Search & Seizure – Denial of Motion to Suppress without Evidentiary Hearing

¶2 n.2:

Jenkins’ motion papers were inadequate and the circuit court would have been correct in denying him an evidentiary hearing. All Jenkins filed was a one-page motion with the assertion the officers had looked inside his windows; the motion was not supported by an evidentiary affidavit based upon an affiant’s personal knowledge. Nelson v. State, 54 Wis. 2d 489, 497-98, 195 N.W.2d 629 (1972), and State v. Garner, 207 Wis. 2d 520, 532-33, 558 N.W.2d 916 (1996), require that a defendant must allege facts in a suppression motion which would entitle him to relief. A court addressing a pretrial suppression motion must

provide the defendant the opportunity to develop the factual record where the motion, alleged facts, inferences fairly drawn from the alleged facts, offers of proof, and defense counsel’s legal theory satisfy the court of a reasonable possibility that an evidentiary hearing will establish the factual basis on which the defendant’s motion may prevail.

Garner, 207 Wis. 2d at 533. Although we could affirm on the grounds that Jenkins was not entitled to an evidentiary hearing, we choose to address the merits because the parties have not briefed the adequacy of Jenkins’ motion.

For the benefit of the bench and bar, we point out that scarce judicial resources can be saved by close scrutiny of a defendant’s pretrial motions to ensure that they meet the threshold requirements of Nelson and Garner.

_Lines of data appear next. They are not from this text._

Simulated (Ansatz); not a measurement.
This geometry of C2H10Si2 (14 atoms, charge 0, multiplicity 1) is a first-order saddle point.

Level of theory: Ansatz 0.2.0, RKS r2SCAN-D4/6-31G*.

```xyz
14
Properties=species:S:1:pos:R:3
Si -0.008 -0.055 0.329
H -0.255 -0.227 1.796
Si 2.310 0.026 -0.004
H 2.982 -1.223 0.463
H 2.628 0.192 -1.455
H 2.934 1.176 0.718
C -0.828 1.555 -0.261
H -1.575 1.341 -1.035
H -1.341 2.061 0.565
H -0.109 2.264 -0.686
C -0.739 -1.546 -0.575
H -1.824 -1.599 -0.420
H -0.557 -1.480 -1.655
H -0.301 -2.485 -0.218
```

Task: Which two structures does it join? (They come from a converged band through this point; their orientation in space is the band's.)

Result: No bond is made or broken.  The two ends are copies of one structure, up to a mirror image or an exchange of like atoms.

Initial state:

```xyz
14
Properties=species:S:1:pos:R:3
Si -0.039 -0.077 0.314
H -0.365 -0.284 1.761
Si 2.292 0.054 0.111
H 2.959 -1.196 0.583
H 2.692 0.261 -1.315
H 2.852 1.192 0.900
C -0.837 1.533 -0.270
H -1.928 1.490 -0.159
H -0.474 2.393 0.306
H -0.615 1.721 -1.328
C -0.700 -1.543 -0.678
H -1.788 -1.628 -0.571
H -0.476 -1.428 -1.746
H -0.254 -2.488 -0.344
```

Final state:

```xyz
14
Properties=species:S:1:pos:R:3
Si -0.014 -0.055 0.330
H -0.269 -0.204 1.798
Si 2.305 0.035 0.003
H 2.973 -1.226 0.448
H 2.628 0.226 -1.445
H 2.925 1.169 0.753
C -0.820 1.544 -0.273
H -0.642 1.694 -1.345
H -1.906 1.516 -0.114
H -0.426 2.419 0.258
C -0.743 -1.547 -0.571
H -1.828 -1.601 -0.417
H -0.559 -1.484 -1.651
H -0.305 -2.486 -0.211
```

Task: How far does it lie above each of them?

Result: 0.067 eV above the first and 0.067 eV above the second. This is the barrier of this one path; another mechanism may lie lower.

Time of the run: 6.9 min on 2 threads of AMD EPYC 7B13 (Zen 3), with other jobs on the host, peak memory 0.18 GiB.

Lengthy quote provided because the court is clearly trying to convey a message — it is only a matter of time before the opinion is cited by the State for “persuasive” effect, and perhaps manages to find its way into a published, therefore binding, opinion. This is the second single-judge opinion to reach this conclusion recently. For the first, along with a critique, see this post. No need to repeat that critique here, except to say that even if it turns out to be “wrong,” the matter just is not as clear-cut as the court would like to think. That, and the expectation that scarce judicial resources will be conserved by litigating case-by-case the threshold question of whether to hold a suppression hearing could turn out to be a false hope. And that’s before the inevitable cascade of ineffective-assistance litigation.

Warrantless Entry – Exigent Circumstances

Exigent circumstances justified warrantless entry into Jenkins’ curtilage, given ample reason to think Jenkins had just been involved in a hit-and-run, was intoxicated, was inside the residence and could have himself sustained a head injury, ¶¶11-20. State v. Leutenegger, 2004 WI App 127, controlling.